When will Kyle get over the driver switch and enjoy the success he has had since? Not everything has to involve Junior and Kyle needs to stop making issues bigger than they need to be and involving people that do not need to be involved.
Ashleigh Rutledge
Bloomington, Ill.

Totally agree, Ashleigh. I love Kyle's fire and what he brings to the sport. And what I appreciate most about him is that he's embraced his role, unlike his brother. That said, this ongoing, one-way war of words he's having with Junior reeks of desperation, the kind a 5-year-old resorts to with a temper tantrum when he doesn't get what he wants. Kyle needs to spend more time figuring out how to finish in the top 10 when a win is not in the cards and less time trying to rile up Junior Nation.


I must be reading the standings wrong. Roush has 3 cars in the top 12 and Hendrick has 2 but according to you Roush is struggling and Hendrick is far ahead. If you are counting Stewart Hass in the Hendrick team, then you can't claim Stewart Hass is a true start up team. It seems this story depends on what the media want to claim; Hendrick dominance or how good Stewart is as an owner.
Kevin Michaels

Before Mark Martin won Sunday, Hendrick held a 5-2 lead in the win category. Now it's 6-2, and a Roush car hasn't been to victory lane since February. Top 10s: Hendrick 30, Roush 26, with one more car. Top 5s: Hendrick 19, Roush 13, again with one more car.

The purpose of the story wasn't to point out that Roush Fenway was struggling, but rather to show why Carl Edwards hasn't won a race yet this season – which Jack Roush explains rather well.

Still, I don't think there's an argument to be made against Hendrick being the most dominant team in NASCAR right now. Even the Roush drivers acknowledge that.


This and that

I think instead of focusing on Kyle Busch having fun after a race, we should be focused on the serious situation that has unfolded with Jeremy Mayfield. METH?!

As soon as I read that he said he took Claritin-D, I knew he was probably on Meth. The guy could have anything in the world, but he chose to throw it all away to drugs. Kudos to NASCAR for suspending him indefinitely, and I hope he is never reinstated.

I remember watching Jeremy cry after he made it into the Daytona 500, making his dreams come true. By doing something as stupid as drugs, he has dashed all of his dreams and I feel for the people that actually stood behind him and had faith in his capabilities.

I hope Jeremy gets the help he deserves and that this sends a message across the board to everyone affiliated with NASCAR that using drugs does not pay.
Tiffany
Kentucky

NASCAR got hammered for not revealing what drug Mayfield tested positive for, even though it hasn't been much of a secret inside and around the Cup garage for weeks. I wish they had revealed the drug sooner, at least to the drivers who competed against Mayfield, but the bottom line is NASCAR ultimately got it right. They put a drug policy in place; the policy did its job; and NASCAR has taken the action necessary to ensure the safety of its participants. Now let's hope Mayfield gets the help he needs, assuming the allegations are true.

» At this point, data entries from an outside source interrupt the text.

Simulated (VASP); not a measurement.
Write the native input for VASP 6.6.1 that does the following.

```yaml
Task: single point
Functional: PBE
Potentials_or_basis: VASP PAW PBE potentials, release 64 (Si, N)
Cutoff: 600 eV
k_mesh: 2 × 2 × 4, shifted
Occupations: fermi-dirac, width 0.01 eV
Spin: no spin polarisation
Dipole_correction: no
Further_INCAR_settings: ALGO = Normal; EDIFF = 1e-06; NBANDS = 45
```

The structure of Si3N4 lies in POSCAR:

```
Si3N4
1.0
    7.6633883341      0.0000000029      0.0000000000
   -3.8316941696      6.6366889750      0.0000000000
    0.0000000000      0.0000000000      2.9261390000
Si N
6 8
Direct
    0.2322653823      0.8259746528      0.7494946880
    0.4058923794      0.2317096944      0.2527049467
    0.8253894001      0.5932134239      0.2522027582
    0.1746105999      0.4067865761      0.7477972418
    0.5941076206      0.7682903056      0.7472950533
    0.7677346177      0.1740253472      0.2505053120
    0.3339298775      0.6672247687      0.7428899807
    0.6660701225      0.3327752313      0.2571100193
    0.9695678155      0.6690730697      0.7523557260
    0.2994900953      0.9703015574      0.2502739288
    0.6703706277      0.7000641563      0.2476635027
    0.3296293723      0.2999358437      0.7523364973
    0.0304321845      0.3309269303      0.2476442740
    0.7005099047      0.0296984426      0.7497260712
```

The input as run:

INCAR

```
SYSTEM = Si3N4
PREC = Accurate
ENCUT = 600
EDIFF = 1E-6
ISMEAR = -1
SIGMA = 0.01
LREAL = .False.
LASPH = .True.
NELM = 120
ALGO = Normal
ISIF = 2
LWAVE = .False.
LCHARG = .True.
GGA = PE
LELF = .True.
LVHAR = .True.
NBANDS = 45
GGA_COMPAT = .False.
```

So, I'm seeing ads for Bristol tickets on sale. Bristol. The night race. You know, the race that's always sold out, the tickets that get fought over in divorce cases. Those tickets.

This is the first time in my life I've seen this, and it makes me wonder, even in a down economy – shouldn't this be a big time wake-up call to NASCAR that maybe old time fans are deserting?

All those new, improved fans in California and Chicago and Kansas that little France has been chasing for the past decade aren't picking up the slack of the old-timers who are sick of arbitrary rule changes, a contrived and frankly stupid "playoff system", and sky-high ticket prices for mediocre racing action.

What do you think?
Phil York
Richmond, Va.

I agree with you to a point, Phil. I'm not a fan of the 1.5-mile, cookie-cutter tracks. They don't elicit the same kind of intrigue you get when NASCAR heads to Darlington, Martinsville and, of course, Bristol.

But you can't overlook the impact the economy is having. The fact that there are tickets for sale to the night race at Bristol speaks directly to that.


I like to say how pleased I am with the efforts of Marcos Ambrose this year, his efforts on the ovals are getting better as the races go by and many of his fans in Australia are expecting him to win at either Watkins Glen or Sonoma (hopefully both) this year and I was wondering what your thoughts are on his season and do you believe that wins will come for him soon on the oval tracks as well as road?
Ryan Stevenson
Brisbane, Queensland, Australia

Love that we have readers down under, and you should be proud of your boy Ambrose. He's more than just a road-course ringer. He's putting up solid finishes on ovals he's never seen before. And the fact that he's ahead of Kevin Harvick, Martin Truex Jr. and Sam Hornish Jr. in the standings speaks directly to this. Oh, and he has as many top 10s this season as Dale Earnhardt Jr.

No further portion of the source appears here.